Joining Santana will be Ghanaian-American poet Afua Ansong and Charles Kell, a published poet and CCRI Associate Professor of English.
The event, which is free and open to the public, is scheduled for Tuesday, Nov. 19, from 7-9 p.m. at CCRI’s Knight Campus (Room 4090) in Warwick.
Santana is a 2004 CCRI graduate whose poetry speaks to the bicultural immigrant experience of being caught between two cultures, her native country of the Dominican Republic and that of her adopted one of the United States.
She has published several books, including “Pelo Bueno and other poems” (2010) and “Domestic Poems” (2018). Her poems have been featured in a multitude of publications, and she is a 2015 recipient of the very prestigious MacColl Johnson Fellowship from the Rhode Island Foundation.
Ansong is a Ghanaian-American artist who writes poetry and teaches contemporary and traditional West African dance. A 2018 and 2015 BRIO recipient, she writes about the challenges of the African immigrant in the United States, exploring themes of transition, citizenship, and identity.
In her first published book of poems, “American Mercy,” Ansong searches deep within herself to uncover the meaning of being an immigrant and an American and how in her journey, she discovers that “making a person is like building a country or even a people.”

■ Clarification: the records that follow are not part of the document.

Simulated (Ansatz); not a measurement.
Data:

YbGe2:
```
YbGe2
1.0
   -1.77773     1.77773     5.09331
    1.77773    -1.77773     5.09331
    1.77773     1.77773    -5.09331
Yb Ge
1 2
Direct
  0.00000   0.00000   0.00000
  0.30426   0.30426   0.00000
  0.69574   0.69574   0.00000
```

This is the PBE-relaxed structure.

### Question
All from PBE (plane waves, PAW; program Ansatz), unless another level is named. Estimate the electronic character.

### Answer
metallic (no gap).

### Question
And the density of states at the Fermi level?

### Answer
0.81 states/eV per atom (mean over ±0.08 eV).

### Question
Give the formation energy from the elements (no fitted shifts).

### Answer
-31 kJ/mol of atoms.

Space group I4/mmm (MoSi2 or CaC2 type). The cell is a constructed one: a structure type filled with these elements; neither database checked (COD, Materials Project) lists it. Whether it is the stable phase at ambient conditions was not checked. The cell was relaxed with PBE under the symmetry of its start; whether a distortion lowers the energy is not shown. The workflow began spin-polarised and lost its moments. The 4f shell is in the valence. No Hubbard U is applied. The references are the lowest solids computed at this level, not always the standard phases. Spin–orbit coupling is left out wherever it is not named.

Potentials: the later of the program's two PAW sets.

Kell recently published his first book of poems, “Cage of Lit Glass” (2018). The work engages themes of death, incarceration, drug use and family strife through a range of physical, emotional and philosophical spaces. The debut book received the 2018 Autumn House Poetry Prize.
The reading, organized by Kell, is meant to share common experiences with CCRI students and the larger community.
“With myself as a first-generation college student and Ansong and Santana writing from the immigrants’ experience, it is my goal to show students through our work that we all share experiences in life that they can relate to and learn from,” Kell said.